Plan could keep money issues from getting in the way of cleanup.
By Zafrir Rinat | Apr.17, 2013

Many Israeli waterways are still polluted despite the billions of shekels that have been spent on sewage treatment plants in the past few years, according to a study commissioned by Zalul Environmental Association. The reason, says Zalul, is a failure to repair damaged or malfunctioning waste treatment systems. In some cases, the nongovernmental organization notes, even relatively inexpensive repairs are held up by bureaucracy or, in the case of some of the poorest local governments, by a lack of funds.

Gadi Rosenthal and Dana Gabay of Kivun Strategy and Economics evaluated pollution events in Israeli streams and responses to them. According to the report they issued last week, each year the Environmental Protection Ministry’s hotline receives between 300 and 350 reports of waterway pollution. More than 80 percent are the result of problems originating in the pipes or pumps of a wastewater treatment plant operated by a local government.

While wealthier communities generally fix significant malfunctions within a few days, poorer local authorities, especially in Arab communities, often cannot address the problems for months on end. As a result, waterways are heavily polluted and serious environmental damage occurs.

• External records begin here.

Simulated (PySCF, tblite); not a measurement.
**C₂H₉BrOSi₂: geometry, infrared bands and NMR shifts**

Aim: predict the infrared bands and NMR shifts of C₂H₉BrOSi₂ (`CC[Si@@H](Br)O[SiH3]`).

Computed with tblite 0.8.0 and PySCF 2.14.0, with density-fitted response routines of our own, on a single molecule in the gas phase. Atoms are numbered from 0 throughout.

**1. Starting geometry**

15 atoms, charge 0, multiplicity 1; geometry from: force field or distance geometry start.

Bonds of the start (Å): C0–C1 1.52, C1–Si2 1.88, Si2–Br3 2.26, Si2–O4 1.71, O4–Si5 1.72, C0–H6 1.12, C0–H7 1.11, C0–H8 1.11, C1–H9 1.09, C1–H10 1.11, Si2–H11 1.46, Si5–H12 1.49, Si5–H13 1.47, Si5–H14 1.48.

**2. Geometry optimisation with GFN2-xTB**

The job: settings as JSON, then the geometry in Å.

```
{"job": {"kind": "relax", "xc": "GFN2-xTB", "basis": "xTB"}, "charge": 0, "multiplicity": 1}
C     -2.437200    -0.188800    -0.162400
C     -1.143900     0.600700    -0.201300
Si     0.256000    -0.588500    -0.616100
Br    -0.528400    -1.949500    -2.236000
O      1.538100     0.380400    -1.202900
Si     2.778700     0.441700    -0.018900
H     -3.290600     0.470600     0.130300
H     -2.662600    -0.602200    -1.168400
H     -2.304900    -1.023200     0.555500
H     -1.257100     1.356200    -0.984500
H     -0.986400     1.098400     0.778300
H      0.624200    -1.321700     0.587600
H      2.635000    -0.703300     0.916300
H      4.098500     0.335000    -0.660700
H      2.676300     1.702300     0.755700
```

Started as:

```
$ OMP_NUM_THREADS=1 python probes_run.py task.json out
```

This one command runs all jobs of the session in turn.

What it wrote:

For example, last year sewage flowed into the Yehiam stream, in the Galilee, for three months before the malfunction causing the problem was fixed. A similar situation occurred in the Iron stream, due to a malfunction in a pumping station in one of the area’s Arab towns.

The report cites a few outstanding examples of pollution in recent years. These included repeated problems with the sewerage systems in Upper Galilee towns that caused serious damage to the Nahal Beit Hakerem nature reserve, as well as malfunctions in the system at Jisr al-Zarqa that polluted the nature reserve around the Taninim stream, the only stream in the coastal area through which wastewater does not flow.

The Water Authority responds to waterway pollution by issuing a repair order requiring the responsible entity to fix the problem, at its own expense. But the report notes that in many cases the responsible party is a local government or water utility that lacks the funds for the repair, even though the average cost of such work is around NIS 31,000.

In other cases the delay in making the repair is due to bureaucratic complications, as when more than one party is responsible for the problem.

Kivun’s solution, which Zalul plans to promote, calls for creating a sort of superfund that could be used to repair waterway pollution events within a few days of reporting. The Water Authority would collect payment from the responsible party at a later date.

“We have to deal with these malfunctions the way we deal with putting out fires,” explained Kivun’s Rosenthal at a meeting last week of environmental groups and government representatives to discuss the report. “First you deal with the fire and then you deal with covering the cost of the damage.”

He noted that the total cost of these repairs would be about NIS 11 million annually, far less than the cost of cleaning up the streams when repairs are delayed.

Most of the meeting’s participants supported the idea of an immediate-response mechanism. But some stressed that at the same time there must also be a way to ensure that the local authorities and water corporations continue to invest the funds necessary to prevent the malfunctions in the first place.